I guess the wording is unclear. The code is even more unclear.

Take a look: ffmpeg/libavfilter/vf_fps.c:234-245 
<https://github.com/FFmpeg/FFmpeg/blob/1128aa875367f66ac11adc30364d5652919a2591/libavfilter/vf_fps.c#L234-L245>, 
within write_frame(). There is a comment, "If we have status (EOF) set, 
drop frames when we hit the status timestamp." I have a hard time 
relating it to what the code does.

If you can clarify what the code a) actually does, and b) is supposed to 
do, I am glad to try to describe that more clearly.

>>   Possible values are:
>>   @table @option
>>   @item round
>> -Use same timestamp rounding method as used for other frames.
>> +Use same rounding method as for other frames, to convert the ending input PTS
>> +to output PTS.
> Useless change.

"Useless"? No, it restates for clarity what the rounding operates on.

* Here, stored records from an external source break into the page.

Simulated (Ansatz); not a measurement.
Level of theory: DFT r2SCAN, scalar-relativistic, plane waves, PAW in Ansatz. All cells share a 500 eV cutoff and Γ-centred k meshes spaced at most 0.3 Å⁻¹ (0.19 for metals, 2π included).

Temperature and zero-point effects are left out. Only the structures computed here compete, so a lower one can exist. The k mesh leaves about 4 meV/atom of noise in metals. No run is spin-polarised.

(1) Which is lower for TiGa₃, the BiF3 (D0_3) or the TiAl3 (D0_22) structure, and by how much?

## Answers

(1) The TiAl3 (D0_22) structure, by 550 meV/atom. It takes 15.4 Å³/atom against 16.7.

However, "not very useful, and not worth the cost in extra words"?  
Maybe so. I will take another look at these words when I edit to reduce 
word count.

>> +
>>   @item pass
>> -Pass through last frame if input duration has not been reached yet.
>> +Round the ending input PTS using @code{up}. This can have the effect of passing
>> +through one last input frame.
>>   @end table
>> +
>>   The default is @code{round}.
>>
>>   @end table
>>
>> -Alternatively, the options can be specified as a flat string:
>> +Alternatively, the options may be specified as a flat string:
>>   @var{fps}[:@var{start_time}[:@var{round}]].
> The remaining part is far too long and not acceptable.

By "the remaining part" I understand you to mean the remaining three 
paragraphs in the main section, and the entire subsection "Details". I 
presume you still want to keep the "Examples" subsection.

I think what I put in those paragraphs is all true. It all accurately 
describes the code. It all explains points which I found to be necessary 
to understand as I was trying, as a user, to figure out if the *fps* 
filter would accomplish a purpose I wanted to do.

> Allow me to repeat: The patch is currently not ok.

Your earlier comments are about specific points. Some I agree with, some 
I disagree with. But I can imagine working with you to resolve them.

Your final comment, "The remaining part is far too long and not 
acceptable", comes across as a rejection of the very idea of improving 
*FFmpeg* documentation.

*FFmpeg* is a complex tool. Even apparently simple filters are complex. 
The present documentation is inadequate to explain to a user how the 
code behaves. This presents a big obstacle for *FFmpeg* users. Traffic 
on the ffmpeg-users list proves this constantly.

What do you have against removing this obstacle? What do you have 
against documentation which describes what the code actually does?

I will go through all these comments and make a revised patch. Let's see 
how that looks.

> Carl Eugen
Best regards,

      —Jim DeLaHunt, software engineer, Vancouver, Canada